The Pros and Cons of Google’s Featured Snippets

You have probably noticed that when you conduct a search on Google you can now usually find your answer without having to click through to a website. The information is conveniently presented as a short blurb in a box at the top of the results page.

However, these boxes are causing more problems than you might realize.

What is a Featured Snippet

When you conduct a search on Google, sometimes the results page will present you first with a box containing a short answer to your query before the standard results format (page name followed by URL followed by page sample). These boxes are known as “featured snippets,” or “answer boxes.”

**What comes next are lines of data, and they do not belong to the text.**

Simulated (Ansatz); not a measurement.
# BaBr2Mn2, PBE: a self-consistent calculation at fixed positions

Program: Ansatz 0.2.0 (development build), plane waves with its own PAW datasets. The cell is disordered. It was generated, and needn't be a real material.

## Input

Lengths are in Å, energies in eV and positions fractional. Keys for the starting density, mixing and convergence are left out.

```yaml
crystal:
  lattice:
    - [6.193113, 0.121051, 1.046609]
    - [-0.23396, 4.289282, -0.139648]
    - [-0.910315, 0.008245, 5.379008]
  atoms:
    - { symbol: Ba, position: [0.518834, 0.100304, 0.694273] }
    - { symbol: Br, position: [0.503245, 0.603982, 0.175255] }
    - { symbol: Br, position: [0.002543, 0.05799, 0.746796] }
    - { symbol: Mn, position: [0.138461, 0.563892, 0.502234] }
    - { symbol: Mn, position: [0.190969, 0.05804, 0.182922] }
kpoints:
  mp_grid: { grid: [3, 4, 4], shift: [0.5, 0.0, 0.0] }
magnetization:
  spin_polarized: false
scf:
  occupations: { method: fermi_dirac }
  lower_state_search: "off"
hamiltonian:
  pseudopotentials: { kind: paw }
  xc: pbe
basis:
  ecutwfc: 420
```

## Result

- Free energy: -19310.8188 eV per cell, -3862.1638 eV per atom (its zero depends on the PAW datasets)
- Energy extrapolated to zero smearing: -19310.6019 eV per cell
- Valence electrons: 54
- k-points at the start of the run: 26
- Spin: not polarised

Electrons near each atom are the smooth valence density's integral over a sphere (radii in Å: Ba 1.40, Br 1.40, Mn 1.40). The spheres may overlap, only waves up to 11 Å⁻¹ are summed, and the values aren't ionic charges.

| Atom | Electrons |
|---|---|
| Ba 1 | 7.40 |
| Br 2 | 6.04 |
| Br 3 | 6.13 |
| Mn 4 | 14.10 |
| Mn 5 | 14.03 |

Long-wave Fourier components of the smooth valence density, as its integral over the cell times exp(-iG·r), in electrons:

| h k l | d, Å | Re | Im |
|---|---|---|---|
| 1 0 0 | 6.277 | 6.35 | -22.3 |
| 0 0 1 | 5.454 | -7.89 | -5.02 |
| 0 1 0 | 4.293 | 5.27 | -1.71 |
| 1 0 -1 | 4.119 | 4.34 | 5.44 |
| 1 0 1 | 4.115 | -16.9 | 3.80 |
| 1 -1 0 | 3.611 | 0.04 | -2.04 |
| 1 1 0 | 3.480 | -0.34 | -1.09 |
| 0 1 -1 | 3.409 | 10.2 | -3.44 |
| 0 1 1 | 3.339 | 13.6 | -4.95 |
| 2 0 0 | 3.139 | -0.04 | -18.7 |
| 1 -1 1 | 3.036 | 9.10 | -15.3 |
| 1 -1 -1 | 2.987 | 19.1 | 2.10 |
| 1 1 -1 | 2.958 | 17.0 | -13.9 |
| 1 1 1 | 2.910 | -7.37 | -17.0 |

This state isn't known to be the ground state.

Featured snippets are given the most visible position on the SERP, but are considered as occupying slot #0 on the page. The first search result to appear in the standard format, after the snippet box, is still considered the #1 ranked search result.

What’s Good

Ahref is a company that provides tools, solutions and research on SEO. They released a study in May that details the effects of featured snippets on interactions between users and listed sites.

Ahref explains that the information that appears in the featured snippet comes from one of the sites in Google’s search results for that particular query. According to the study, the information usually comes from one of the top 10 ranked results.

It is often difficult for sites to climb the ranking ladder once they are in the top 10. The #1 position sees the highest percentage of user click-throughs, so that is the position sites are trying to get to. What’s great about the snippet is that getting a site’s information featured in the #0 spot is much easier than getting it #1, as it only requires a few small adjustments to the site’s content.

According to Ahref, keywords have a large effect on whether a site’s content will be featured, but it is long-tail keywords that trigger the majority of featured snippets.

They also found:

  • Google doesn’t seem to be featuring only pages with the strongest backlink metrics.
  • Words that most trigger featured snippets: recipe (2.3%); best (2.3%); vs (2.3%); make (1.3%); definition (1.3%).
  • Most featured websites: wikipedia.org (11.2%); wikihow.com (1.7%); allrecipes.com (1.3%); quora.com (1.2%); webmd (1.1%).

The Problem

Featured snippets pose an advantage to the user who no longer has to visit many websites to answer their query; however, this means there is less traffic going to the sites that appear in the search results—including the featured site.

Ahref found that for SERPs that don’t have a snippet, 26% of clicks go to the first URL listed, while pages with a featured snippet only see 8.6% of clicks go to the featured site and 19.6% go to the #1 slot.

They also found that results on SERPs with a featured snippet are clicked on 70.2% of the time, as opposed to 74.2% SERPs without featured snippets.

As the writers as Ahref say, this is not surprising since the point of the featured snippet is to make the searcher click through fewer websites for their answer.